Miller: The great disparity
In the Frisco neighborhood where I live, there are two interesting homes I pass often when I bike to work in summer. One is actually the former home of a high school friend, as normal a single-family home as one can imagine back in the 1980s when Staci lived there with her family. Two summers ago, the seemingly abandoned home underwent a remodel that dragged on month after month. Trucks appeared full of materials, presumably to redo floors, walls, ceilings – whatever. I can only imagine the remodel cost was well into six figures, given the amount of work involved.
To this day, I have never seen any evidence of anyone living in this home, even temporarily.
Across the street, another modest home was leveled sometime last year to make way for a mega-mansion, the likes of which we don’t see much of nowadays. I don’t know anything about the owners, but judging from the size of this place, they either have an enormous family or are, perhaps, opening an orphanage.
But I doubt it. Chances are it’s some couple who’ve done well and have opted to create their “dream home” – a phrase in real estate parlance that generally equates to way more room than anyone needs in a dwelling coupled with energy-guzzling extras like a second fridge, oven and dishwasher, a spa, a home theater, etc. As I pedal past and look at the half-dozen or more vehicles out front and workers busy on the mansion, it’s hard not to think there just might be a little big of excess at work here – bad enough in the boom years but almost an insult in a time when so many remain out of work and so many other homes sit empty and/or in foreclosure.
Changing channels, I recently volunteered with some other Rotarians at the Tuesday night community dinner down at the Elks Lodge. Every week, several hundred folks show up to get a hot meal at no cost, a response from the community to assist those in need. There they were, regular folks of all kind representing the faces behind the statistics: 8.7 percent of all Coloradans are unemployed, compared to 3.5 percent in March of 2007.

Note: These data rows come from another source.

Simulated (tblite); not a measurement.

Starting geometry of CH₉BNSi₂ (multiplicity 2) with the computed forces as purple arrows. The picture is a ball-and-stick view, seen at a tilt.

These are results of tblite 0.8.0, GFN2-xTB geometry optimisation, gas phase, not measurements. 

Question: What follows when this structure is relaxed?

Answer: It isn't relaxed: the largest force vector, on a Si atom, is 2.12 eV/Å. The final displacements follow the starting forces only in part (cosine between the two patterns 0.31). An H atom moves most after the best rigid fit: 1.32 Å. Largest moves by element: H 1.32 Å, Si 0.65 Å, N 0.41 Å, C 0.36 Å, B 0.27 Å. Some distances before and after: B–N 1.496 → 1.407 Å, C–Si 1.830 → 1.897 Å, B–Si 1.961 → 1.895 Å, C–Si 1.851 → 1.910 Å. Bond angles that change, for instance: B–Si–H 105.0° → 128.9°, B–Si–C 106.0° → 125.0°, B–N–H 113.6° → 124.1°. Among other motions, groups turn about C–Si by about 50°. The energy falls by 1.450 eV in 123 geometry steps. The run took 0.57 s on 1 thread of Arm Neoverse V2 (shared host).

Meanwhile, the food banks scramble to fill their shelves for the constant need while around 20 percent of us lack basic health insurance. Over the winter holidays, our community scrambled to raise $50,000 in emergency funds for those who need it – real money for some, but perhaps just the cost of the bathroom fixtures in the mansion.
This is the part where I might be expected to say I don’t begrudge the mansion builders their well-earned home or the corporate CEO his private jet. But I do, and I’m not alone in the feeling that the disparity of wealth – still evident here in Summit County with the log mansions and high-flying second-home owners and visitors – has reached disturbing proportions in the U.S. And we’ve heard the figures: The richest 10 percent of American control a whopping two-thirds of the nation’s net worth. The bottom 90 percent controls about 27 percent.
It’s diabolically simple, as former labor secretary Robert Reich explained in an excellent two-minute video posted recently (http://youtu.be/JTzMqm2TwgE): As the wealthy get wealthier, their ability to influence policy in Washington grows, which in turn results in even more policies created to favor the accumulation and retention of wealth – mostly in the form of lower taxes. Both parties are culpable, but one in particular has sided with the rich to the exclusion of almost all else. Why else, for one example, would they lobby for continued tax breaks for the rich in the midst of a national economic crisis? (Answer: Because they have been paid, in the form of campaign donations, to do so. And with the Supreme Court’s awful ruling last year allowing corporations to donate at will to candidate campaigns, it will only get worse).
Meanwhile, the middle class, as it’s weakened, is turning on itself. We have tea party folks on one side saying the government spends and taxes too much, and liberals on the other saying the money we do have is not spent in the right places (on the military, for one example, or on frivolous corporate tax breaks). Both sides have compelling arguments, neither can be completely right – yet the rich and their champions in Congress continue to amass great wealth as the rest of the nation bleeds.
Oh, it’s broken alright: the economy, Congress, the middle class. What the cure is no one can agree, and neither the president nor Congress appear to have the ability to set aside politics and the concerns of the next campaign to do what’s necessary to identify and implement real change.
In the meantime, Wall Street is doing great, and some can still build that dream home – that dream mansion, even. As in Greece, perhaps soon that house on the hill may be surrounded by an angry mob demanding to know what happened to theirs.
And nobody knows.
Summit Daily editor Alex Miller can be reached at email@example.com or (970) 668-4618.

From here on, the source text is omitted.